Last night was for Ronald McDonald House of NY. If you want to get involved directly, with the NY chapter, here’s their contact info:

Ronald McDonald House in New York City
405 East 73rd Street
New York, NY 10021 USA
Phone: 212 639-0100
Fax: 212 472-0376

Each show has a theme. Last night it was a Tribute to the Blues Brothers. Sweet (both in theory, in advance, and in retrospect, now that we got to thoroughly enjoy it)!

The series is called Leave a Lasting Mark. The next one is on August 23rd at City Winery. It will be a different style, very special show. After that, they will return to the normal format, at Rockwood Music Hall Stage 2 (where last night’s show was), on September 25th. That show will be a 3-hour extravaganza, paying tribute to The Last Waltz by The Band!

24 musicians participated in last night’s show (not unusual!). I’ll mention every single one of them, but I will not attempt to enumerate the combinations or tell you which people were on which songs. I’ll simply describe the evening in a few generalities. Here is the set list, just to put you in the mood. Smile

SetList

Every performer donates their time to these shows. That doesn’t just include time on stage, but time rehearsing (except when they show up last minute, not having made the rehearsal, and still blow the audience away!). We gave them many ovations last night, but you can do so (in your head) as you read along…

Who doesn’t love the Blues Brothers? Who doesn’t love Soul music? Who doesn’t love brass sections? Who doesn’t love high-energy live performances by dozens of people? If you raised your hand to any of those, leave now! (In starker terms, no soup for you!) Winking smile

Every song last night was packed with energy, delivered by top-notch musicians, with a passion for entertaining (clearly, they loved the songs they were performing). In the audience, a lot of head bobbing, foot tapping (and stomping), clapping (during the songs, to the beat). Of course, wide smiles all around.

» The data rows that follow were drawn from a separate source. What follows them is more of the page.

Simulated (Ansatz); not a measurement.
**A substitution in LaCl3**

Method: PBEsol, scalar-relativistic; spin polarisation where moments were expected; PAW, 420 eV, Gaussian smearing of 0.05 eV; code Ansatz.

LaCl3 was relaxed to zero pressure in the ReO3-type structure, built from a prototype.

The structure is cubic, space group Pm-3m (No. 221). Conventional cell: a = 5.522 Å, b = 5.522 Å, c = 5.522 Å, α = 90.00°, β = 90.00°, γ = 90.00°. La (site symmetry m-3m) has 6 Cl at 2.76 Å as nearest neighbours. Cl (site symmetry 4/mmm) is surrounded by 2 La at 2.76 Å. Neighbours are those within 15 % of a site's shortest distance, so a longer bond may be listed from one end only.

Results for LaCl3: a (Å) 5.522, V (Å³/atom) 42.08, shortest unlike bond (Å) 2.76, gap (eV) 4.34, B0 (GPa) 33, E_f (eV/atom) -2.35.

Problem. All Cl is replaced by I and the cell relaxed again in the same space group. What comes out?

One guy took it up a level, participating in much of the show from his seat. When we were called on to get up and Shake Our Tail Feather, he did, very enthusiastically. It was fun to see him so in the spirit. Fun, with the exception that he sat opposite me at our table, and in getting up with so much gusto, spilled his wine all over my jeans and soaked the floor around my feet. Oh well, the price of joy isn’t cheap. Smile (My jeans are in the laundry as I type this, thanks for asking!) Winking smile

There were a number of band changes (shuffles, all done reasonably quickly/efficiently). There were also a number of troopers who played on all songs (perhaps taking a break on one or two, but never leaving the stage. Sam had trouble getting a full horn section, so those that showed up did yeoman’s duty and were on stage start-to-finish. Let’s cover them first, giving them the credit they’re due.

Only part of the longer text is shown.